“Low pay, LOW LOW PAY!”
“Fair pay, AMERICAN WAY!”
“Kick the rat OUUT!”
Many D.C. office workers, particularly those who work in the vicinity of 13th and G streets, 14th and F streets or Connecticut and L streets NW, have passed an unkempt yet tightly organized assemblage of men and women marching in an oval while repeating singsong chants such as these.
Often, this “information line,” as the Mid-Atlantic Regional Carpenters’ Union called it, moved deliberately beneath the shadow of a huge, inflatable rodent with unlovely teeth and belly sores painted onto its bulk.
The loud, shuffling display, designed to alert the public to the unsavory practices of this or that subcontracting company, popped up — always with a valid permit, of course — across downtown D.C for the past decade. This month, however, the union announced that it was ending the motley parades. “Accordingly, your services will no longer be needed at this time,” the letter from the union said.
Did you ever go by and wonder what it’s like on that line? In January 2012, after bumping into a musician friend walking the circle one day, I became one of those for-hire demonstrators. I marveled as I walked at the fierce loyalties, familial affection and plain old solidarity that spilled from the ranks. Regulars like “Mamma,” “Lady L” and “Romeo” walked the walk and hollered the chants for years: “(Company name here), they pay real skimpy; that’s the reason my pockets are empty!” In the time-honored tradition of union picketing, we would echo this and many other original “hollers.”

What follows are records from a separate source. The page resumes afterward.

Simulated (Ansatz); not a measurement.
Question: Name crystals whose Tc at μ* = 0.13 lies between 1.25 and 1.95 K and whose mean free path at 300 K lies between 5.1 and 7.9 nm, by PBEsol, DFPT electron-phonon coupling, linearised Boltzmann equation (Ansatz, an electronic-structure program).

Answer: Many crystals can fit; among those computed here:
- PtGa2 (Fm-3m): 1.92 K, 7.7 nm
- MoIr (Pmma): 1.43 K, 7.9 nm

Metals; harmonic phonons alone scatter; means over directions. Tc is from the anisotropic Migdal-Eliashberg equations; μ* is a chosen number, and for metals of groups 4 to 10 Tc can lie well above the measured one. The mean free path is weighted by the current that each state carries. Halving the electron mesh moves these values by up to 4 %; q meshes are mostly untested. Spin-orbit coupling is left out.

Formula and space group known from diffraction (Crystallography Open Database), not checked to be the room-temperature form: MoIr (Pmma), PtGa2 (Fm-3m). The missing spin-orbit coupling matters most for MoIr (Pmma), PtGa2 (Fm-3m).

On the line, the pay was more than $10 an hour and the hours reasonable. We were doing it for the paycheck, though that doesn’t mean we didn’t agree with the cause. When pressed, my fellow marchers clearly sympathized with the union; they understood what a union wage could mean to a worker.
The savvy ones arrived early with coffee and collapsible folding chairs, or at least a crate that could be used from time to time to take the weight off tired legs and feet. The more seasoned the marcher, the more substantial the footwear. One part-timer — a former lawyer, we were told — walked in tight oxfords, not a good choice. In the winter, when I started, it was an intimidating blur of headscarfs, furry Cossack hats, wool caps and down coats, with a few Dallas Cowboys or Chicago Bears warm-up jackets thrown in. Redskins gear was surprisingly rare.
When I arrived, many of the ensemble beat cowbells and plastic buckets. Eventually, we dropped that “go-go”-inspired racket — one of the union guys said it was fallout from a court case — but our lusty bellowing continued until the turn of this year.
After many stabs at fitting in, I found my niche. The strident cries of “You’re off rhythm” died away, and I got used to the friendly heckling and occasional disparaging stares of passersby. Now the whole enterprise has marched into history. The District’s downtown streets will be quieter. They’ll be less interesting, too.